Banks feel under no obligation to lend to SMEs

The economy is in a bad state and unemployment is rising, and small businesses are also suffering as banks are refusing to lend to many potential customers. There are no legal obligations for banks to lend to people so they are only motivated by their desire to see borrowing increase and apparently this desire is not very strong.

Banks have said that the demand for loans is low and that is why they are having to refuse loans to some of the people who come to them. The Small Business Federation disagrees with this statement however and says the banks are receiving many applications for loans. Small businesses often need an injection of capital from a bank loan to allow them to expand.

Critics have said that banks are capable of making the number of refusals look less than they actually are by only noting those refusals of formal applications, despite many people being refused after a casual enquiry. Business owners also fear that the requesting of a loan may make their overdraft more expensive.
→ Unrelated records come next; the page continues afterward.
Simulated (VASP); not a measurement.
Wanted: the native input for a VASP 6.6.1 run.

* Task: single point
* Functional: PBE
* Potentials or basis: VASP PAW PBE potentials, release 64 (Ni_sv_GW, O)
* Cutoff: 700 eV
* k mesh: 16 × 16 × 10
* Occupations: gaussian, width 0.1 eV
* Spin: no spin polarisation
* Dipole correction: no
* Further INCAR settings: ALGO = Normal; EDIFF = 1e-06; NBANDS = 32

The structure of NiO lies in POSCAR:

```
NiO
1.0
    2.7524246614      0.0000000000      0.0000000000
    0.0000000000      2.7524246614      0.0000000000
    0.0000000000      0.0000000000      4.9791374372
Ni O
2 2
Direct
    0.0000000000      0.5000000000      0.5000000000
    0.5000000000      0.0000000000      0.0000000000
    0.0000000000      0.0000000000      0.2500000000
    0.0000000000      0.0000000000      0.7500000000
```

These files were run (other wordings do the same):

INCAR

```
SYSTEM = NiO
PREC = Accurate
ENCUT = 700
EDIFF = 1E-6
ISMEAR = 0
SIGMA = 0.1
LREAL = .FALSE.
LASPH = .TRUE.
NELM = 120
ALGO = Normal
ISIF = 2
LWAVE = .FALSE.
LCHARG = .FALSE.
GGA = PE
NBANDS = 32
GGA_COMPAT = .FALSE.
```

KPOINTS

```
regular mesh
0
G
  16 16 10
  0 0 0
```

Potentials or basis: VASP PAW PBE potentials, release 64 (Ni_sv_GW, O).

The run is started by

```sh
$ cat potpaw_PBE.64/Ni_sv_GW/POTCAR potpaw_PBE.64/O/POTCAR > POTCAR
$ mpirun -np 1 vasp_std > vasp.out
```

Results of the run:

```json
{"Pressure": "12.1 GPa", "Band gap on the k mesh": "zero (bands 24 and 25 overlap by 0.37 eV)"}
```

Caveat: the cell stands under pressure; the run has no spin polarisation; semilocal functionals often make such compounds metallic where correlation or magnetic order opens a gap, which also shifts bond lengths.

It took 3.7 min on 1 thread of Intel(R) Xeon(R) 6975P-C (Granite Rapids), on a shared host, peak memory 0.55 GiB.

The fact that the economy is doing badly can be a good opportunity for those businesses which are strong enough to weather the bad times. They are seeing their competition going out of business and this means there is a good opportunity to expand. The problem is they need capital to do this and they banks are refusing to provide it.

Osbourne’s promise of a country that will encourage business now seem hollow to many of those wanting to borrow. It also seems the government is doing little to encourage more manufacturing in Britain, something that many people want. This rebalancing of the economy will be a very difficult task as the growth figures in manufacturing need to be very high, recent figures suggest that manufacturing is still declining.